MIME-Version: 1.0
References: <20220108164617.3130175-1-jaegeuk@kernel.org> <YdvoxkAAquI17UbX@infradead.org>
 <a23a3226-95d9-9835-c1c7-2d13f4a1ee16@redhat.com> <CAEe=SxnWeK0pSfijPKJSTxBiMgD1Ev69fV3qSTCgWASk0b3vhA@mail.gmail.com>
 <9efbbcb7-29cd-a8ab-0632-01986edc862f@redhat.com>
In-Reply-To: <9efbbcb7-29cd-a8ab-0632-01986edc862f@redhat.com>
From:   Tim Murray <timmurray@google.com>
Date:   Mon, 10 Jan 2022 22:53:16 -0800
Message-ID: <CAEe=Sx=C8e7=A6ziy8dYC+FvkWvVYZ+o=XMCP_4vX0efsUPT4Q@mail.gmail.com>
Subject: Re: [PATCH] f2fs: move f2fs to use reader-unfair rwsems
To:     Waiman Long <longman@redhat.com>
Cc:     Christoph Hellwig <hch@infradead.org>,
        Jaegeuk Kim <jaegeuk@kernel.org>,
        LKML <linux-kernel@vger.kernel.org>,
        linux-f2fs-devel@lists.sourceforge.net,
        Peter Zijlstra <peterz@infradead.org>,
        Ingo Molnar <mingo@redhat.com>, Will Deacon <will@kernel.org>,
        Boqun Feng <boqun.feng@gmail.com>
Content-Type: text/plain; charset="UTF-8"
Precedence: bulk

On Mon, Jan 10, 2022 at 8:15 PM Waiman Long <longman@redhat.com> wrote:
> That is not how rwsem works. A reader which fails to get the lock
> because it is write-locked will remove its reader count before going to
> sleep. So the reader count will be zero eventually. Of course, there is
> a short period of time where the reader count will be non-zero until the
> reader removes its own reader count. So if a new writer comes in at that
> time, it will fail its initial trylock and probably go to optimistic
> spinning mode. If the writer that owns the lock release it at the right
> moment, the reader may acquire the read lock.
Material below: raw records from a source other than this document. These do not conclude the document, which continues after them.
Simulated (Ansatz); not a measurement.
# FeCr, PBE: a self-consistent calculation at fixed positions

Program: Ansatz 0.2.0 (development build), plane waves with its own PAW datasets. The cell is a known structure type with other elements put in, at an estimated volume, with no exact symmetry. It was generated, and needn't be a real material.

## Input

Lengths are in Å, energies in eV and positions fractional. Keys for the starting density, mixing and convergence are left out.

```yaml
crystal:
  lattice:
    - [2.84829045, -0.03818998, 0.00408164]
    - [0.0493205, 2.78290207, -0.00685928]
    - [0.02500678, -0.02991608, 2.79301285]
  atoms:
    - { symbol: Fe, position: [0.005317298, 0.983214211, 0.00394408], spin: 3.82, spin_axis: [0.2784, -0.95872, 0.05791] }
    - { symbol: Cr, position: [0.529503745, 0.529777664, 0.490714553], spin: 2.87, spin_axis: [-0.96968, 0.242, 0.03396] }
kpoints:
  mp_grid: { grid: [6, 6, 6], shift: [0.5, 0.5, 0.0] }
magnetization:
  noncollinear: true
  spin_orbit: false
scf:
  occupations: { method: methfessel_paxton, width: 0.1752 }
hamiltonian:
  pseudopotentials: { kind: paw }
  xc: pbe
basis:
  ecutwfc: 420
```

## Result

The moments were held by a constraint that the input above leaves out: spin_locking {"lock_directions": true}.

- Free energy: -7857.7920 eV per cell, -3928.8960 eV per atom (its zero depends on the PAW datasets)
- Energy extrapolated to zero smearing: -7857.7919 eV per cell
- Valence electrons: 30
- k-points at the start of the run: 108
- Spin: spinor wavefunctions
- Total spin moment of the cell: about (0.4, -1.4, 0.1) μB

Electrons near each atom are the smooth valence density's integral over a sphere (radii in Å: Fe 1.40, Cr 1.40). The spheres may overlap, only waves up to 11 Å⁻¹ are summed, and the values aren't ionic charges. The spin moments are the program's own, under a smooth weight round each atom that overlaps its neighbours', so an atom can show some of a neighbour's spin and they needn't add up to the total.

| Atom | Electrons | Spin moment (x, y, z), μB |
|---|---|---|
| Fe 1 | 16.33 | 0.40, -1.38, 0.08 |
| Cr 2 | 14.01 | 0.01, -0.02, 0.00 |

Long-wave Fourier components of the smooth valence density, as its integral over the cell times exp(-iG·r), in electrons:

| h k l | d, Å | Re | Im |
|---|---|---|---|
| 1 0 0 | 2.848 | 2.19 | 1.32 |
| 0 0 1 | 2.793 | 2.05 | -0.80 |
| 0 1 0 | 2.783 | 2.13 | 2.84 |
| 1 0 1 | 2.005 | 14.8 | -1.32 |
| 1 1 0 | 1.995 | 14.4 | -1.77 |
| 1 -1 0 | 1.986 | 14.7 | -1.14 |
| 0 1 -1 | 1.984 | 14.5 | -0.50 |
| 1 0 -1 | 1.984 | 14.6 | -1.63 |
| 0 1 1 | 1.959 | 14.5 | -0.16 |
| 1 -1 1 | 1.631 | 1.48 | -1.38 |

Thanks for the correction, that makes sense. I haven't spent too much
time on rwsem internals and I'm not confident about when flags are set
and cleared in sem->count; is there a case where sem->count after
up_write() could be nonzero?

An example from one trace:

1. Low-priority userspace thread 4764 is blocked in f2fs_unlink,
probably at f2fs_lock_op, which is a wrapper around
down_read(cp_rwsem).
2. f2fs-ckpt runs at t=0ms and wakes thread 4764, making it runnable.
3. At t=1ms, f2fs-ckpt enters uninterruptible sleep and blocks at
rwsem_down_write_slowpath per sched_blocked_reason.
4. At t=26ms, thread 4764 runs for the first time since being made
runnable. Within 40us, thread 4764 unblocks f2fs-ckpt and makes it
runnable.

Since thread 4764 is awakened by f2fs-ckpt but never runs before it
unblocks f2fs-ckpt in down_write_slowpath(), the only idea I had is
that cp_rwsem->count is nonzero after f2fs-ckpt's up_write() in step 2
(maybe because of rwsem_mark_wake()?).

> I do have a question about the number of readers in such a case compared
> with the number of writers. Are there a large number of low priority
> hanging around? What is an average read lock hold time?
>
> Blocking for 9.7s for a write lock is quite excessive and we need to
> figure out how this happen.,

Just to be 100% clear, it's not a single 9.7s stall, it's many smaller
stalls of 10-500+ms in f2fs-ckpt that add up to 9.7s over that range.

f2fs is not my area of expertise, but my understanding is that
cp_rwsem in f2fs has many (potentially unbounded) readers and a single
writer. Arbitrary userspace work (fsync, creating/deleting/truncating
files, atomic writes) may grab the read lock, but assuming the
merge_checkpoint option is enabled, only f2fs-ckpt will ever grab the
write lock during normal operation. However, in this particular
example, it looks like there may have been 5-10 threads blocked on
f2fs-ckpt that were awakened alongside thread 4764 in step 2.

I'll defer to the f2fs experts on the average duration that the read
lock is held.